It was for all intent and purpose an extravagant display of opulence never seen in this country at least since the burial ceremonies of President William V. S. Tubman in 1971. His reign as President lasted for 27 unbroken years and he became known as the Father of the nation.
His funeral and burial ceremonies were attended by dignitaries from around the world including former Ghanaian President Kwame Nkrumah and former Emperor Haile Selassie of Ethiopia. The occasion was attended by much pomp and pageantry befitting a long serving head of state.
He was laid to rest on the grounds of the Centennial Memorial Pavilion. In the style and fashion of slain US President John F. Kennedy, an “eternal flame” was lit at the foot of President Tubman’s grave. The flame has however long since been extinguished owing perhaps to financial reasons.
Recalling history further, Stephen Allen Tolbert, brother of President William R. Tolbert, founder of the Mesurado Group of Companies, former Finance Minister and a multi-millionaire before his appointment to the Finance Ministry, died in a plane crash off the shores of Greenville. He was buried in Bensonville, then Bentol, in a simple concrete vault overlaid with marble tiles.
More to that, another Monrovia socialite, a successful and well known businessman and former Liberia National Police(LNP) Director, W. Thomas Bernard, popularly called Tommy Bernard, was laid to rest at the Palm Grove Cemetery in a simple concrete vault overlaid with marble tiles. His funeral, which was attended by thousands of ordinary Liberians rivaled but to a lesser extent that of Liberian football wizard and legend, Wanibo Toe.
Placed into proper context, those funerals were held at a time in history when existing economic conditions were far better than what currently obtains. The economy was certainly not in a tailspin as it is now with negative growth rates.
With the exception of football legend Wanibo Toe, President Tubman, Stephen Tolbert and Tommy Bernard were men whose no small means could afford even golden caskets and elaborate mausoleums. Perhaps their respective families had and felt no need to assert themselves through such feckless, extravagant and lavish displays of opulence.
The extravagant and lavish display of opulence by Minister of State Nathaniel McGill has since raised much public furore and has been widely condemned by the public. The public is incensed that in the midst of extreme economic difficulties, when most people can hardly afford a daily meal, a public figure would brazenly display such wealth and extravagance to honor a dead person.
But Minister McGill is not alone in this regard. His comes in the wake of Maritime Boss Eugene Nagbe and his purchase of a luxury SUV said to be valued at 75,000 US dollars while another official posted on Facebook pictures of himself washing a newly purchased brand new vehicle with champagne as a gift to his wife.
Looking back, a few years ago most of the current crop of government officials had virtually nothing, neither were they known to have inherited wealth in cash, real estate or landed property. It is very clear in the minds of the public that such wealth now being displayed was acquired not by dint of hard work but by the illegal siphoning of public funds to their personal bank accounts.

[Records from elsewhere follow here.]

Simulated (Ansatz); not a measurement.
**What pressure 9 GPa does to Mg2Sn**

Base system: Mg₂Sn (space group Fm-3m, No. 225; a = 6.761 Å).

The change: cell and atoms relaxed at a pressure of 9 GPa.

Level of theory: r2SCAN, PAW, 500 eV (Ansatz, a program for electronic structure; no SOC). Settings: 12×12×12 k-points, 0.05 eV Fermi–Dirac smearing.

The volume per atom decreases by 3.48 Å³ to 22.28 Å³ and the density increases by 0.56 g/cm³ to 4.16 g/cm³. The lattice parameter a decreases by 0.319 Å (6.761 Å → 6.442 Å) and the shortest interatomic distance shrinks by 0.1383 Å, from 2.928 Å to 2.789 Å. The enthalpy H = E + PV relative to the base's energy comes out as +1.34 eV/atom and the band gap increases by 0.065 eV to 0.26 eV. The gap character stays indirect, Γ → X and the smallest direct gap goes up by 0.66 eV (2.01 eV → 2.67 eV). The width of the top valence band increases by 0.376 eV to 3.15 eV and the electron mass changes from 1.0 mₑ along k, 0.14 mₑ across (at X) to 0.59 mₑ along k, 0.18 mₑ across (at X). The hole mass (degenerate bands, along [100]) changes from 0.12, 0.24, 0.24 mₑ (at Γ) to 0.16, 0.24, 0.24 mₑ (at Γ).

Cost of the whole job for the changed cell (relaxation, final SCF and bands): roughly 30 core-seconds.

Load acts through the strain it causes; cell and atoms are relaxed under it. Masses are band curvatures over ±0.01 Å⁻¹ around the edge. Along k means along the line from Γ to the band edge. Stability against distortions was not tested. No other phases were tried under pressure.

From what this newspaper has gathered, the public is incensed and there appears to be a deep undercurrent and growing wave of public disgust and rising discontent which does not bode well for the success of a second term run by President Weah.
Reports of plans underway to narrow the playing field for elections by contriving new rules intended to disenfranchise opposition parties or figures including denying them access to their bank accounts all in order to prevent them from contesting the presidential slot is a risky and very dangerous path to tread.
Perhaps those fomenting such plans are not aware that things could backfire and could do so to their own detriment. They should and ought to draw lessons from recent history where the son of President Sirleaf lost massively to George Weah in the Montserrado County senatorial elections in 2014 and that of CDC Thomas Fallah who lost massively to Darius Dillon in the 2020 Montserrado County senatorial elections.
According to political analysts, this is a common thread (protest votes) running between both elections. Both candidates were popularly rejected by the people. Further, according to analysts, public sentiment against this government for the spate of unbridled corruption by public officials is high and continues to rise by the day especially in the face of worsening economic conditions.
There is little wonder, therefore, that there is an increasing national chorus calling for the establishment of a War and Economic Crimes Court for Liberia. And there is little doubt that this is sending jitters down the spines of many past and current government officials.
The current thrust of the Liberian Senate calling for the establishment of what it calls a Transitional Justice Commission to examine the TRC Report is, in the eyes of the public, another futile attempt to railroad the hopes and aspirations of the Liberian people for a new and just social order and an end to the culture of impunity.
According to local and international legal experts, members of the Liberian Senate appear to be a warped understanding of the principles of Universal Jurisdiction and the non-remissibility of war crimes and crimes against humanity.
Moreover, according to the experts, there appears to be a concerted attempt to twist the interpretation of international laws and statutes ensconced in Conventions and Protocols to which the Liberian government is signatory in order to accommodate select interests.
In this regard, they opine, this government runs the risk of the imposition of sanctions should it continue to foot drag on the establishment of a war and economic crimes court for Liberia. In the final analysis, the choice is President Weah’s because it is more likely than not that he will take ultimate responsibility.